GIANT WARNING: Remember, programmer directly runs agent commands on your machine, without prompting you first. The o1 models are brand new and should not be trusted to do this! You have been GIANT WARNING warned.

programmer settings set agent o1-preview-2024-09-12_o1harness
# OR
programmer settings set agent o1-mini-2024-09-12_o1harness

The o1 agents currently don't work very well, and might do dangerous things. But they do work!

Examples

  • "What processes are listening on port 4512?" ... "ok, please kill them"
  • "What's in frog.jpg?"
  • "Write a function to determine if a tic-tac-toe game is won in a file called tictactoe.py. also write unit tests, and iterate until they pass."
  • "Fix all the type errors in this project"

Usage

Just

programmer

Alternatively:

programmer prompt <initial_prompt>

To resume from an earlier state:

programmer --state <state_ref>

Tracking

Programmer is designed to get better over time. For that we need to track trajectories, identify good and bad ones to add to Evaluations (like unit tests for AI), and then iterate on programmer's prompts and architecture to improve against the Evaluations.

By default all trajectories are logged to .programmer/weave.db. You can turn on cloud logging with programmer settings set weave_logging cloud. Trajectories will be saved to Weave at wandb.ai

You can turn on git tracking with programmer settings set git_tracking on to get programmer to track all of its work in "programmer-*" branches. Each git state will be associated with the Weave trajectories, and you can browse the diffs with programmer ui

UI

Run

programmer ui

to run the local streamlit UI. This should work with either weave_logging:cloud or weave_logging:local, but there are some bugs with local mode at the moment.

Programmer UI screenshot

Weave UI

When weave_logging is set to "cloud" you can use the Weave UI at wandb.ai to browse traces.

Settings

Settings are stored in .programmer/settings

programmer settings set weave_logging

  • off: no logging
  • local: log to local sqlite db
  • cloud: log to weave cloud at wandb.ai

programmer settings set git_tracking

  • off: no git tracking
  • on: programmer with make programmer-* branches and track changes

Improving programmer

programmer is designed to be improved using weave, our toolkit for AI application development. What does this mean?

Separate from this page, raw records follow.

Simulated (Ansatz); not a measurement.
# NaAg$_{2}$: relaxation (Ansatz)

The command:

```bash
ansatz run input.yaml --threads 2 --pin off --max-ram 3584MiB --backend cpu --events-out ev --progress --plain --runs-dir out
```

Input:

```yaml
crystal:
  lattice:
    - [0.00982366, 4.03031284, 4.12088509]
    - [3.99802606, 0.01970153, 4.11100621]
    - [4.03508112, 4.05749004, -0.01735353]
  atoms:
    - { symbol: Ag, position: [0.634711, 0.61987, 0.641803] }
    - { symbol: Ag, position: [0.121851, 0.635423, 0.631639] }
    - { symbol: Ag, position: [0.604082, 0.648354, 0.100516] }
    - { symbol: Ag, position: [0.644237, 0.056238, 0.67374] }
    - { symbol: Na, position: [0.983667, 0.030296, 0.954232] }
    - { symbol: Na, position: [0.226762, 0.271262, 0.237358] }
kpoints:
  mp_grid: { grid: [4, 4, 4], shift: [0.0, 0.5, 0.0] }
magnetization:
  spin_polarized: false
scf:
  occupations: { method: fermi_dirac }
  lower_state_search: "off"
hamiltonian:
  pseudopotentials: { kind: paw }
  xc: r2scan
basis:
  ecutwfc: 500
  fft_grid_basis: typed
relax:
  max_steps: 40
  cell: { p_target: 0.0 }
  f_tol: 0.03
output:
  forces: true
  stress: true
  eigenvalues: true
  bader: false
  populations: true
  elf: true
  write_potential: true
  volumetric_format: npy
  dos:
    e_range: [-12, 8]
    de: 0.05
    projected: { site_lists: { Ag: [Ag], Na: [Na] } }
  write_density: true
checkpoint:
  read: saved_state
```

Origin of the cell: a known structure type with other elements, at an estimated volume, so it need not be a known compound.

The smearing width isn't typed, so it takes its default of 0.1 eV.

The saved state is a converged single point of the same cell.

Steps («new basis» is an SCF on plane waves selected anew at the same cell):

  • you can browse traces and evals in the Weave UI at https://wandb.ai
  • programmer can resume from earlier states, with the --state argument
  • programmer will log all of your interactions to a local sqlite database, or the central Weave service.
  • This data can be used to improve programmer over time, by building Evaluations, fine-tuning, and other techniques.

To run the evaluation:

python evaluate.py

roadmap

  • weave server tracking
  • git state tracking
  • basic trajectory UI
  • user-annotation of good and bad behaviors
  • eval generation